Don Draper Lets it Bleed

The ad exec tries to reverse his downward spiral as ‘Mad Men’ begins its final season

Jon Hamm and Jessica Paré
Frank Ockenfels 3/AMC
By Jonathan Ringen
Apr 06, 2014

When we last saw Don Draper, it was the end of 1968 and darkness was closing in fast. The Mad Men ad exec’s Clintonian ability to emerge undamaged from alcohol-fueled mayhem, erratic professional behavior and the pressures of living a double life had finally collapsed. His daughter, Sally, caught him having an affair; in the final episode, he revealed during a meeting with a client that he was raised in a brothel, and he was put on indefinite leave by Sterling Cooper & Partners. “He’s essentially unemployed, his marriage is not great, his relationship with his daughter is fraught,” says Jon Hamm, who has played Draper for six unmatched seasons. “He realized it’s time to take serious stock of his life. That’s a pretty good jumping-off point from where we start in Season Seven.”

The first half of Mad Men’s final season begins in the U.S. on April 13th, with the action picking up not long after Draper’s breakdown. When the show ends next year, it will have spanned the entirety of the 1960s – from the optimism of the Kennedy years through the breaking of the counterculture wave with Nixon’s election. But just because Draper’s life is in turmoil, don’t assume that times are passing him by. “The story of the show is not about Don growing out of touch,” says Mad Men creator Matthew Weiner. “I think that society caught up to Don. What I was trying to show about 1968 was that the carnality, the violence, the insecurity, the anxiety ... that’s Don’s wheelhouse.”

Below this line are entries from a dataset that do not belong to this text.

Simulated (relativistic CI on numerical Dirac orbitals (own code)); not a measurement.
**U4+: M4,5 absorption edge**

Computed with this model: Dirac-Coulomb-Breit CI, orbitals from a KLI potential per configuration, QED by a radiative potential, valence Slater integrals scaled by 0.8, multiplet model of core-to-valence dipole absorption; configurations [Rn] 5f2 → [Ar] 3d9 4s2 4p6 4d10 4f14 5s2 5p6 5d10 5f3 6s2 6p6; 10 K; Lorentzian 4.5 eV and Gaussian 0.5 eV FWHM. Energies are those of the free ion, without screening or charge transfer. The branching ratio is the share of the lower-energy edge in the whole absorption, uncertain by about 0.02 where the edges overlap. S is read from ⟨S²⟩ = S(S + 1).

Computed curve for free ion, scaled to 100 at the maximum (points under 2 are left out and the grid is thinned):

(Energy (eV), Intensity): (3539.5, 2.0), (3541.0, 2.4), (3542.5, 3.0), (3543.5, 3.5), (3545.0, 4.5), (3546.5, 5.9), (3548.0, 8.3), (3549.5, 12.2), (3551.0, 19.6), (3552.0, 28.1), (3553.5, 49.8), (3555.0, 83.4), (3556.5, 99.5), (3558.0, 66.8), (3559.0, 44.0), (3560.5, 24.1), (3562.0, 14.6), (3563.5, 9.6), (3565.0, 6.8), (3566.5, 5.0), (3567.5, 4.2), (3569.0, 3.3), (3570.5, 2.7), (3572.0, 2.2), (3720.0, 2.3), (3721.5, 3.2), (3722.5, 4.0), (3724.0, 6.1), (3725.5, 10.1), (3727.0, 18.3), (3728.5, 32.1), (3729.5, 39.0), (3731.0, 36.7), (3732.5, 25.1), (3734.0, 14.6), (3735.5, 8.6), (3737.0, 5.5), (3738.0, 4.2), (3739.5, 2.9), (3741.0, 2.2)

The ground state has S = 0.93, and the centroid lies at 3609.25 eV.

Weiner and his team have nine episodes on the page and have filmed the first seven. Those episodes will air this spring, with the final seven appearing in 2015, after a 10-month break. All 14 are being shot at the same time, although the cast was given a brief hiatus after Episode Seven. “Not long enough to grow my hair back, though,” says Vincent Kartheiser, who plays Sterling Cooper partner Pete Campbell, one of several characters who have relocated to L.A. in the new season. “If I don’t have my hair back, I feel like it’s the same season.”

Splitting a show’s final season is a strategy that Mad Men’s network, AMC, first explored with Breaking Bad, to huge ratings. “I did, obviously, pay attention to Breaking Bad,” says Weiner. “But the whole reason we’re splitting the season like this is because it was tremendously successful for the network.”

Still, the move presented interesting opportunities. “I realized that the 10-month gap meant that Episode Seven better have a little bit of a finale to it, and Episode Eight better be a bit of a premiere,” says Weiner, adding that he directed the seventh episode himself. “And honestly, part of me thinks, as a viewer, you know, why not let [the show] go on a little bit longer?”